This passage to me embodies Memorial Day. It is a time for us to gather as a nation and remember those who have gone before us so that “that from these honored dead we take increased devotion to that cause for which they gave the last full measure of devotion – that we here highly resolve that these dead shall not have died in vain, that this nation under God shall have a new birth of freedom, and that government of the people, by the people, for the people shall not perish from the earth.” [2]

On this day we remember, we must also be challenged. The fight this nation has endured for its creation and prosperity is not over.

Freedom is never more than one generation away from extinction. We didn’t pass it to our children in the bloodstream. It must be fought for, protected, and handed on for them to do the same, or one day we will spend our sunset years telling our children and our children’s children what it was once like in the United States where men were free. [3]

As John Kennedy reminds us:

The world is very different now. For man holds in his mortal hands the power to abolish all forms of human poverty and all forms of human life. And yet the same revolutionary beliefs for which our forebears fought are still at issue around the globe–the belief that the rights of man come not from the generosity of the state, but from the hand of God.

We dare not forget today that we are the heirs of that first revolution. Let the word go forth from this time and place, to friend and foe alike, that the torch has been passed to a new generation of Americans–born in this century, tempered by war, disciplined by a hard and bitter peace, proud of our ancient heritage–and unwilling to witness or permit the slow undoing of those human rights to which this Nation has always been committed, and to which we are committed today at home and around the world.

Let every nation know, whether it wishes us well or ill, that we shall pay any price, bear any burden, meet any hardship, support any friend, oppose any foe, in order to assure the survival and the success of liberty.

This much we pledge–and more. [4]

I leave you today with the closing words of a speech President Ronald Reagan delivered on June 6, 1984. It was the fortieth anniversary of D-Day.

We are bound today by what bound us 40 years ago, the same loyalties, traditions, and beliefs. We’re bound by reality. The strength of America’s allies is vital to the United States, and the American security guarantee is essential to the continued freedom of Europe’s democracies. We were with you then; we are with you now. Your hopes are our hopes, and your destiny is our destiny.

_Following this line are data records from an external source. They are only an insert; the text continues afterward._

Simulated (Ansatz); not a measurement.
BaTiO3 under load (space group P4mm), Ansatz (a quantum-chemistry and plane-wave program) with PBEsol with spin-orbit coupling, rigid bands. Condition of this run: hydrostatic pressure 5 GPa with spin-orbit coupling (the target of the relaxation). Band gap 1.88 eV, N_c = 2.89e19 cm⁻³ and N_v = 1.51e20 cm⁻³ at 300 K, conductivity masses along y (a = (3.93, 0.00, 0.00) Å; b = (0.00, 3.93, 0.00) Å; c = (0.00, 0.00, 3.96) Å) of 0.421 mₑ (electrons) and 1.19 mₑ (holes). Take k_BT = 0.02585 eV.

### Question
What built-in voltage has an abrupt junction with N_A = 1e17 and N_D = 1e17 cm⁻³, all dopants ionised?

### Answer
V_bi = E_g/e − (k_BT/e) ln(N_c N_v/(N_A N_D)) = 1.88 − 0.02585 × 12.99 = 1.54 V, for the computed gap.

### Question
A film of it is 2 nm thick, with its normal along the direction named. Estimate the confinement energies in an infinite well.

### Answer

Here, in this place where the West held together, let us make a vow to our dead. Let us show them by our actions that we understand what they died for. Let our actions say to them the words for which Matthew Ridgway listened: “I will not fail thee nor forsake thee.”

Strengthened by their courage, heartened by their value [valor], and borne by their memory, let us continue to stand for the ideals for which they lived and died.

Thank you very much, and God bless you all. [5]

I hope you and your family have a very happy Memorial Day. But, I also hope you take a moment on this day to remember.

References:

  1. Joshua 4:21-22b (KJV)
  2. Lincoln, Abraham. “Gettysburg Address.” Avalon Project. http://avalon.law.yale.edu/19th_century/gettyb.asp (accessed May 27, 2012).
  3. Reagan, Ronald. The Quotations Page. http://www.quotationspage.com/quote/33739.html (accessed May 27, 2012).
  4. Kennedy, John. “Inaugural Address of John F. Kennedy.” Avalon Project. http://avalon.law.yale.edu/20th_century/kennedy.asp (accessed May 27, 2012).
  5. Reagan, Ronald. “On the 40th Anniversary of D-Day.” The History Place. http://www.historyplace.com/speeches/reagan-d-day.htm (accessed May 27, 2012).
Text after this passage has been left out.